The reporting entities associated with Artal Participations S.a r.l. converted 408,434.70 shares of Series B convertible preferred stock into 20,421,735 common shares after shareholder approval and other conditions were met. This follows an earlier acquisition of the preferred shares at $65.00 per share.
The filing shows an internal shift from preferred to common equity rather than open-market buying or selling. After conversion, Artal Participations S.a r.l. indirectly holds 175,156,062 common shares, underscoring its role as a major shareholder. The change mainly affects capital structure and voting alignment between preferred and common classes.
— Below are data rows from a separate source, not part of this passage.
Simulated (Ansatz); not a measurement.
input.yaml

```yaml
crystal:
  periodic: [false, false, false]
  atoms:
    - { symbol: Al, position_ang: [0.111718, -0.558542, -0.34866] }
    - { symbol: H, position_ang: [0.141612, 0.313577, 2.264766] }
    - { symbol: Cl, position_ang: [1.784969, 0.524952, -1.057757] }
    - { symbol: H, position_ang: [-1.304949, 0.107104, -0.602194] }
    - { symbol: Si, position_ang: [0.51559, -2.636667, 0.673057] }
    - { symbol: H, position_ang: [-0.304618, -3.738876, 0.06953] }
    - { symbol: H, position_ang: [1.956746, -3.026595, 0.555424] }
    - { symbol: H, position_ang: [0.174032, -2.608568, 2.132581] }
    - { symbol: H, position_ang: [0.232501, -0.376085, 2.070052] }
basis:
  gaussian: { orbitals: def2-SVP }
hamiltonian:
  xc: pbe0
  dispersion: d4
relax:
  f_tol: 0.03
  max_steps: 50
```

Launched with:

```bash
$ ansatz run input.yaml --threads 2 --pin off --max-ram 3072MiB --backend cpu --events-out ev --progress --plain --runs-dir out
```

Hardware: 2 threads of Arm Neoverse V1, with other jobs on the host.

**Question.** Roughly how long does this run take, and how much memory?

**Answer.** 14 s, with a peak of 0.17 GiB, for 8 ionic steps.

Because there are no discretionary market trades or new cash flows here, the informational signal is modest. The update clarifies ownership and confirms that the conditional terms tied to shareholder approval were satisfied on April 30, 2026, completing this stage of the financing structure.
Insider Trade Summary
| Type | Security | Shares | Price | Value |
|---|---|---|---|---|
| Grant/Award | Series B Convertible Preferred Stock | 408,434.7 | $0.00 | -- |
| Exercise | Series B Convertible Preferred Stock | 408,434.7 | $0.00 | -- |
| Exercise | Common Stock | 20,421,735 | $0.00 | -- |
Footnotes (1)
- Pursuant to the terms of a Preferred Stock Purchase Agreement, dated as of January 29, 2026, Artal Participations S.a r.l. acquired an aggregate of 408,434.70 shares of Series B convertible preferred stock, $0.01 par value per share (the "Preferred Stock") of the Issuer at a price of $65.00 per share. Each share of Preferred Stock would automatically convert into 50 shares of the Issuer's common stock, par value $0.001 per share (the "Common Stock") upon receipt of shareholder approval and the satisfaction of certain other conditions (the "Conditions"); however, absent the satisfaction of such conditions, the shares were not convertible, and as such, the Preferred Stock was originally reported on Table I. On April 30, 2026, all Conditions were met, and the 408,434.70 shares of Preferred Stock became derivative securities and automatically converted into 20,421,735 shares of Issuer Common Stock. These securities are directly held by Artal Participations S.a r.l. The sole shareholder of Artal Participations S.a r.l. is Artal International S.C.A. The managing partner of Artal International S.C.A. is Artal International Management S.A. The sole stockholder of Artal International Management S.A. is Artal Group S.A. The parent company of Artal Group S.A. is Westend S.A. The majority stockholder of Westend S.A. is Stichting Administratiekantoor Westend (the "Stichting"). Mr. Amaury Wittouck is the sole member of the board of the Stichting. Each of the Reporting Persons (other than to the extent it directly holds securities reported herein) disclaims beneficial ownership of the securities held by the other Reporting Persons, except to the extent of such Reporting Person's pecuniary interest therein, and, pursuant to Rule 16a-1(a)(4) under the Securities Exchange Act of 1934, as amended (the "Exchange Act"), each of the Reporting Persons (other than to the extent it directly holds securities reported herein) states that the inclusion of these securities in this report shall not be deemed an admission of beneficial ownership of all of the reported securities for purposes of Section 16 of the Exchange Act or for any other purpose.